Could there be a connection between the performance degradation in CoD:BO2 vs XBox 360 and the fact that it uses 2xMSAA where no other Wii U game is using it (or is this part true)?
This is one of the things I was thinking. BO2 might be "sub HD" but at 60fps it's pushing significantly more pixels per second than a comparable 1280 x 720 30fps version would, plus there's the MSAA thing as you say. Along with explosions and other effects generating transparencies it would seem a good place to look for bandwidth issues.

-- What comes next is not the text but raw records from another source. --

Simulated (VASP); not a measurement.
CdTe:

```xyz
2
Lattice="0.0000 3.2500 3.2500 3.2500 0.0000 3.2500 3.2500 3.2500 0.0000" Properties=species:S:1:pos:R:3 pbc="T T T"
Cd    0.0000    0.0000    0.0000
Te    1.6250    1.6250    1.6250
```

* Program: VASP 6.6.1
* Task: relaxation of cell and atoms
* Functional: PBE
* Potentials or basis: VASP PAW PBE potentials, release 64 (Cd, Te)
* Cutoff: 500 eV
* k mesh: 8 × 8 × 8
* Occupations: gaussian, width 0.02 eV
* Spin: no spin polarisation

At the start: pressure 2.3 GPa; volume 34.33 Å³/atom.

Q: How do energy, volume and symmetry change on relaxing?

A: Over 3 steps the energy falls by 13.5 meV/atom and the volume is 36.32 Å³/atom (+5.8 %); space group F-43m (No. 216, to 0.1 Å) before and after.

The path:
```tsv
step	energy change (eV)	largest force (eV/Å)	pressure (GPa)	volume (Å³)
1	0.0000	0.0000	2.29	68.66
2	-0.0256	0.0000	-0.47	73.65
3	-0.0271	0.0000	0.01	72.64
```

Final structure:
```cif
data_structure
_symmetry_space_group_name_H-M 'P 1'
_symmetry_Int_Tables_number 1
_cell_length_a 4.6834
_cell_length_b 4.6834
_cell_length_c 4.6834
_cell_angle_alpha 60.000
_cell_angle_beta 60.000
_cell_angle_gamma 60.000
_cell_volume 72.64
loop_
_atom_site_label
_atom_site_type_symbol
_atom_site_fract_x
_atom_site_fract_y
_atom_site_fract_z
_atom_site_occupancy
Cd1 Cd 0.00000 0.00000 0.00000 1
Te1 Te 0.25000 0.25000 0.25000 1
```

Xenos' 8 ROPs, built in to the eDRAM, can do 4x MSAA in one cycle. With 32-bit color and 32-bit depth/stencil over 32 samples (or 64 depth-only) we're looking at a really really wide internal datapath of 2048-bits after the ROPs, or 128GB/s at 500MHz. With only 2xMSAA you would need 64GB/s. But this still leaves a huge range above the main RAM bandwidth of 17GB/s where you could still be bandwidth limited on fill.
The figure MS give for edram bandwidth is 256GB/s, as it can do a full-speed alpha blend. The PS3 does a surprisingly good job of keeping up, under the circumstances!
So given a scenario where the external interface on Wii U's eDRAM is just as fast on Xenos's, that gives you 32GB/s (it could be that like on Xenos Nintendo went with a synchronous core and RAM clock, which would give you a slightly higher 35.2GB/s). Now let's say that this time around you can texture from eDRAM. With Wii U's limited main RAM bandwidth this is desirable. In fact, it could be entirely possible that you must texture from eDRAM, which AFAICR was the case in Flipper/Hollyoowd AFAIK, which would make a big bandwidth hit on it unavoidable. In this case it's easy to see how Wii U's GPU eDRAM bandwidth could end up a limiter long before Xenos's, while still providing tremendously more than what main RAM alone does.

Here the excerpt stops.